Arts

Making playwright August Wilson a household name

Theater veteran leads a USC workshop showcasing the nuances of the acclaimed artist whose dialogue reads like poetry

April 06, 2016 Allison Engel

Michele Shay, who teaches Shakespeare and Chekov, is on a mission to make sure the American playwright August Wilson becomes just as well remembered as those two theatrical greats.

Earlier this semester, Shay came to the USC School of Dramatic Arts to lead a weekend seminar on Wilson. Part of the ongoing Spotlight@SDA series that brings notable theater practitioners to the university, the workshop was open to student actors of all ethnicities. Twenty were chosen by application for two full days of monologue, scene and character work, as well as lectures, discussion and videos about the playwright.

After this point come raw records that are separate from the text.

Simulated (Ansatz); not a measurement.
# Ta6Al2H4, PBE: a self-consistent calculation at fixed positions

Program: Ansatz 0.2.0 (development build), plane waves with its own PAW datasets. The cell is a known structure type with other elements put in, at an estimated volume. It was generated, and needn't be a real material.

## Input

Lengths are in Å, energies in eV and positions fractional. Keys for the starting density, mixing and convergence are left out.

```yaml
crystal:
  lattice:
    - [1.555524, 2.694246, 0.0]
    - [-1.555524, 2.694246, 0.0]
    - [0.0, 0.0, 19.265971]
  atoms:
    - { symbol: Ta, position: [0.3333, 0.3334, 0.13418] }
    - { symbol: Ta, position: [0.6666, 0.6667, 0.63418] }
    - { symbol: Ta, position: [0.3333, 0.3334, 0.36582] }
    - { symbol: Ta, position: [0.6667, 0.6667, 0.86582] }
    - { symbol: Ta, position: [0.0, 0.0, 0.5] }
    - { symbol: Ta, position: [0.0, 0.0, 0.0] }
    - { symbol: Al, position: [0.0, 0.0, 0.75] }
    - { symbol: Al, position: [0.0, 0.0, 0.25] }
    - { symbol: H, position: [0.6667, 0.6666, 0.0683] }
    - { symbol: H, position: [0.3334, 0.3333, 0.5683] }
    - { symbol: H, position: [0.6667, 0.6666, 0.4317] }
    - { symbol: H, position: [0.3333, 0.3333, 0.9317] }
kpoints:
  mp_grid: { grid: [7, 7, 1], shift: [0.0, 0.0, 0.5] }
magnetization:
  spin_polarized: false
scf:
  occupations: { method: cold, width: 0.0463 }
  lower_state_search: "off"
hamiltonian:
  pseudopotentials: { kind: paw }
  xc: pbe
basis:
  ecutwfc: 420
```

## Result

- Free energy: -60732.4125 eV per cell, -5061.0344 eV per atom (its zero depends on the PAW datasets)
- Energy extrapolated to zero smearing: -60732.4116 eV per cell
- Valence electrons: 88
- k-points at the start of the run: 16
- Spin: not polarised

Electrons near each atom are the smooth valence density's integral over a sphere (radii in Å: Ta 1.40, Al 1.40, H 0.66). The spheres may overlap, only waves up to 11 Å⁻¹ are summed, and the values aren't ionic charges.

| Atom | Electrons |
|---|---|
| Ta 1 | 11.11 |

Shay, who has directed all of Wilson’s plays, was nominated for a Tony Award for her portrayal of Louise in Seven Guitars and originated the role of Mame for Wilson’s last play, Radio Golf, told the students she was recruiting them to become “Wilsonian soldiers.”

August Wilson’s greatest characters can be studied like Lear and others.

Michele Shay

“August Wilson’s greatest characters can be studied like Lear and others,” she told the group. “His work has the same rigor and consciousness of heightened language as Shakespeare. His texts are a bottomless pit, with always more to discover.”

She gave the group a challenge: “You, we, are all responsible for making August Wilson a household name.”

Wilson’s roots

Shay started the workshop with a video clip of an interview Wilson did with actress and director Phylicia Rashad about his roots. Wilson, who dropped out of school in Pittsburgh at 16 after being accused of plagiarizing a paper he had indeed written, went to the library every day after that and educated himself. Late in his life, the Carnegie Library of Pittsburgh awarded him a degree, the only such degree it has given.

Influenced by four “Bs” — painter and writer Romare Bearden, poet and writer Imari Bakari, Argentine novelist and poet Jorge Luis Borges and the blues — Wilson wrote plays about African-American life in each decade of the 20th century. The 10 plays (Gem of the Ocean, Joe Turner’s Come and Gone, Ma Rainey’s Black Bottom, The Piano Lesson, Seven Guitars, Fences, Two Trains Running, Jitney, King Hedley II and Radio Golf) are widely performed, and several theaters have produced The Century Cycle in the order written, most notably the Kennedy Center over a month’s time in 2008. Denzel Washington is directing and executive producing all 10 plays, one per year, over the next decade for HBO. He’ll also star in one, Fences, reprising his Tony Award-winning role on Broadway.

Wilson’s name blazes on — literally — at the Broadway theater that was renamed the August Wilson Theatre days after his death in 2005, and there are national August Wilson Monologue Competitions held nationwide, using excerpts from his plays.

“August Wilson wrote out of a need to give a place for our people to speak,” Shay told the students. “He believed we were kings and queens, and gave his characters that level of dignity and respect.” Even if your upbringing is disconnected from Africa, she observed, you aren’t really divorced from your background. “African ancestors want to be remembered,” and “cellular memories” can be called up.

I’m going to help you build a bridge, to find a way to let his characters live within you.

Michele Shay

“I’m going to help you build a bridge, to find a way to let his characters live within you,” Shay said. To perform Wilson’s plays, you need to tap into the power of storytelling, Shay said. “You need to be able to tell a joke and tell a good story.” For dialect work, actors in Wilson’s plays need to find blues rhythms or “blues iambic.”

“Remember, Wilson was a poet first,” she told them, “and his dialogue reads like poetry.”

Connecting with characters

Students began the workshop talking about their ethnic backgrounds, with several of them expressing concerns that they didn’t share the background of growing up in a black neighborhood or that their mixed race might make it harder for them to connect with Wilson’s characters.

Shay reminded them that Wilson himself was half Caucasian (his father was German) and reassured them that actors need to think of themselves as possibilities for roles beyond immediate perceptions.

“Navigating the landscape of the self is a creative process,” she said. “On stage, everything is possible.”

School of Dramatic Arts Interim Dean David Bridel, who introduced Shay at the workshop, said he hopes to have her return to USC and bring more of her Wilson expertise to even more of the school’s students.

“Not only was the feedback from the workshop attendees uniformly positive,” Bridel said, “but this is exactly the type of ongoing educational workshops the school committed to at our Diversity and Inclusion Summit last fall. I’m thrilled with its success.”